Going around the internet recently is a photo of a sign quoting John Stuart Mill “Landlords Get Rich In Their Sleep.” The sign is apparently in a bank, suggesting that the bank thinks it would be a good idea for you to get a loan enabling you to own property, but the meme seems intended to criticize the idea that being a landlord is a good thing, by supplying the passage from Principles of Political Economy from which the quote is ostensibly drawn. The meme creator has posted the following: “Landlords grow rich in their sleep without working, risking or economizing. The increase in the value of the land, arising as it does from the efforts of an entire community, should belong to the community and not to the individual who might hold title.” But that’s not quite what Mill says. The meme cites Book V, chapter 2, section 5 as the source. The first sentence in the meme is mostly accurate, but the second sentence is not in the text at all.
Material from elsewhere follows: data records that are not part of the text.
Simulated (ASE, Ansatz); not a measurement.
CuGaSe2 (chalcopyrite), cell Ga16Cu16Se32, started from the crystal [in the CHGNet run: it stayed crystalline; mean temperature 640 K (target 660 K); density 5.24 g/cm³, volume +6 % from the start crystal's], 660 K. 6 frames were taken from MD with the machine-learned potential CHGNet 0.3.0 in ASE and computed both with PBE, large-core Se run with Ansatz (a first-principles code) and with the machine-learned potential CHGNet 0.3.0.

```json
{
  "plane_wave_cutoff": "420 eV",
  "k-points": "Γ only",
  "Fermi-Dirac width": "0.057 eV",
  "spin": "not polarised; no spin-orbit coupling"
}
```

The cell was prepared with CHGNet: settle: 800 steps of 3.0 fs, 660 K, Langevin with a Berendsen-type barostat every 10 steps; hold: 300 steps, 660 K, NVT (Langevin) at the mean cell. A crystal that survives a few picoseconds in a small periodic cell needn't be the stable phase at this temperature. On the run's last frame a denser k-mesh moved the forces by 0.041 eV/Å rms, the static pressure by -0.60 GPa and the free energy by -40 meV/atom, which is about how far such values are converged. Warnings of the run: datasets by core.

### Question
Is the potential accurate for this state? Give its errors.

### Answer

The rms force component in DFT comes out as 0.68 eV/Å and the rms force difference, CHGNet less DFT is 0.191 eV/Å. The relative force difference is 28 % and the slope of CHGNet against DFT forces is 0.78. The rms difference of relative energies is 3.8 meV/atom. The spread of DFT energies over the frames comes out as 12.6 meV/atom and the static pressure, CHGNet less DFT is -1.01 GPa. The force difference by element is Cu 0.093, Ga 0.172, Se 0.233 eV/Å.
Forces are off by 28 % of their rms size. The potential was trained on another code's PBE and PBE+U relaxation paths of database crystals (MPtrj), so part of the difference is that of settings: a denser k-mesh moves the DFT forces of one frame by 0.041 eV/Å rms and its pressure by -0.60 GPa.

Mill is arguing in this section that it is not improper to tax landlords, because the value of land to which they have title accrues in value without them having to do anything. “Suppose that there is a kind of income which constantly tends to increase, without any exertion or sacrifice on the part of the owners…. In such a case it would be no violation of the principles on which private property is grounded, if the state should appropriate this increase of wealth, or part of it, as it arises…. Now this is actually the case with rent.” Mill is certainly not saying, as the meme implies, that landlords aren’t entitled to rents, only that it’s not unjust to tax them on rents.
But there’s a different level on which the meme is wrong-headed, and wrong to conscript Mill into its purpose. The word “landlord” had a slightly different meaning in the 1840s than it does today. Landlords used to be literal lords, who had title to lands on the basis of royal privilege. While it might be fair to characterize them as not working or taking risks, it’s certainly false in today’s context. While we continue to use the same word, landlords of today aren’t literal lords, just regular people who own properties from which they can derive rental income. This very obviously does involve work and risk. Mid-19th-century objections to aristocratic landlordism do not tell us anything about today’s rental market, nor do they undermine the reality of the work and risk a property owner of today must incur, and without which there’d be an even greater housing shortage. Apartment buildings don’t grow on trees.